While Zeide’s book is a scholarly work, she said it’s being used in five or six university classrooms, her hopes is that it can be accessible to the casual reader as well. The award certainly has the potential to increase its popularity.

“I’ve gotten feedback from people who are not academics who have read the book and enjoyed it, I think especially for the framing, I tried to rewrite the introduction and the conclusion and opening parts of the chapters and really tried to keep an eye toward trying to make it more readable and accessible,” she said. “It’s sort of an interesting award, in that, for some people who are in the food world and especially in bigger cities it means a lot, and people know about it and wait for the results every year. In other places, people have never heard of it. It sort of, depending on the audience, does or doesn’t mean anything, but among my colleagues … it is whenever something has a kind of national and international presence like this foundation does it feels exiting that Stillwater gets to be a part of it. In particularly for me, it’s exciting that’s there is recognition for academic work on food history. The foundation tends to look more toward public-directed forms of food-writing, the fact that an academic book … that kind of writing can also transcend those boundaries and get noticed is exciting.”

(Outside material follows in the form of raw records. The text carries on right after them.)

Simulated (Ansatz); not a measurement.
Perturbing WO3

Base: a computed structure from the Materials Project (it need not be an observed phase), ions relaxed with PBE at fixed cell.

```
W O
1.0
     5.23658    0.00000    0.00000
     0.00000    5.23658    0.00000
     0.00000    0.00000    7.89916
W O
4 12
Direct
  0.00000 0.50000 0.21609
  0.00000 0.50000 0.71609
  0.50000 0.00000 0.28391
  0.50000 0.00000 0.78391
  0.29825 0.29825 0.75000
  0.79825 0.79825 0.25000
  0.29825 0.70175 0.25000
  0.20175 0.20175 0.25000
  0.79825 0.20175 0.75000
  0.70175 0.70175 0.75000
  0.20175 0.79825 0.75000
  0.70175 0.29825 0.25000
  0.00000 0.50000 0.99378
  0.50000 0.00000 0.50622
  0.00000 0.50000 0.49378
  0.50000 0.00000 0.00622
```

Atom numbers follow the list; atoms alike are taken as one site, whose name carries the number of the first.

Zeide, along with Bailey Norwood, founded the Food Studies program at OSU, a multidisciplinary group that collaborates on solutions-based research or actions for food problems. The book Zeide is currently working on has to do with the history of food waste in America and globally. Buoyed by the success of “Canned,” Zeide is writing the next book with a broader audience in mind. “Having the award, it just helps makes a broader audience for why what I’m saying why this stuff is important and hopefully helps me write in a more accessible way. it’s exciting that there are broader organizations bringing attention to this kind of scholarship and it’s very motivating to me and other scholars, as well.”